“Thanks to the processes which we set at work against them centuries ago, they find it all but impossible to believe in the unfamiliar while the familiar is before their eyes.” The Screwtape Letters, Chapter 1
I began re-reading this little chunk of C.S. Lewis loveliness earlier today, and it continually amazes me how he managed to nail our generation decades ago. I see bits of myself in it, though I’m not proud of that fact.
I find it most apparent in my dealings with people these days. Especially my students. I teach music to a challenging group of students, and I daily find myself so focused on their behaviors [the familiar] that I lose track of the child’s heart and the history behind the behaviors [the unfamiliar]. And in doing so, I forget that I’m not just a disciplinarian, meant to whip their behaviors into shape. I’m a minister, and my goal is to get to the heart of them. To show them that maybe there’s a better way. To remember that they’re fighting the same battle between reality and possibility. To acknowledge the emotional, mental, physical beatings that life has dealt them, and to realize that there’s something more, something else, something bigger and better. That they don’t have to perpetuate the cycle.
And yet…to come full circle, I find myself in the same dilemma. I have, in many instances in my life, known doubt and fear and anger and frustration and uncertainty. And in many moments, I hate to say that I’ve come to not only experience those feelings, but to truly dwell in them as though they’re my only reality.

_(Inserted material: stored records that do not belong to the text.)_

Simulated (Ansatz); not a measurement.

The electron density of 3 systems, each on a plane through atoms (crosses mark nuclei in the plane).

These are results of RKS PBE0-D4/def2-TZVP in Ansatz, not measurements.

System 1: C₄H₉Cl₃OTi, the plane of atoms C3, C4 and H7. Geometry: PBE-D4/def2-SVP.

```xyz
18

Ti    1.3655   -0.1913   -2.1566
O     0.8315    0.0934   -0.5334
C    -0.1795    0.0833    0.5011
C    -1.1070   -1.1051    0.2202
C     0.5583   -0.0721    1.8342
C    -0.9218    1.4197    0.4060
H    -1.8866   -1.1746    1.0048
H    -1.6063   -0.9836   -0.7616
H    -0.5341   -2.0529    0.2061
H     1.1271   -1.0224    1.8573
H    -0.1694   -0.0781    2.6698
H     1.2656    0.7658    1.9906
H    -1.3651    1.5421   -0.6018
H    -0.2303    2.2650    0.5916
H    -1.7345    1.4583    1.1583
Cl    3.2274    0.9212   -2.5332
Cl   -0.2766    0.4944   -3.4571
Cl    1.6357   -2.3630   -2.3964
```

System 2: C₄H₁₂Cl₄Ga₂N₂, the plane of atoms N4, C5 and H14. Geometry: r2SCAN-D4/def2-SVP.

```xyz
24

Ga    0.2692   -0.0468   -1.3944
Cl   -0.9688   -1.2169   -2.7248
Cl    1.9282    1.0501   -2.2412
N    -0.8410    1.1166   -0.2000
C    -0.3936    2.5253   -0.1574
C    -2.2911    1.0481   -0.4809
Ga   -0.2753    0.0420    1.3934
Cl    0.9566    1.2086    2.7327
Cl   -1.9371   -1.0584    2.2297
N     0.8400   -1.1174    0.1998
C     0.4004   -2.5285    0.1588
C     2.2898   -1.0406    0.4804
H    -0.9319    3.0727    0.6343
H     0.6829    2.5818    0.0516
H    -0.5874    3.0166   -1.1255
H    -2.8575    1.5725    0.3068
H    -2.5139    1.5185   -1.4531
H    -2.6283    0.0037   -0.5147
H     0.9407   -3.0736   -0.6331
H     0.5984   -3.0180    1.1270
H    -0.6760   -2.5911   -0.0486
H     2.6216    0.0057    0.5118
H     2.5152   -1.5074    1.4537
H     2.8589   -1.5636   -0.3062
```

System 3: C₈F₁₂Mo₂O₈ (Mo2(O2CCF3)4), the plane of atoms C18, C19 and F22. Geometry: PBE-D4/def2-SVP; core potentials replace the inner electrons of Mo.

There is more than doubt. More than fear. More than mistakes. There is more to everything than any of us see. And yet we find it so hard to trust the One who does see it all.
Ahhhh…if Your eyes were mine, what would I see? What is your reality? What is your heart? What would I see if I could stop seeing things “as they are” and start really seeing them…as they are…
Let me strive to see with Eyes bigger than mine.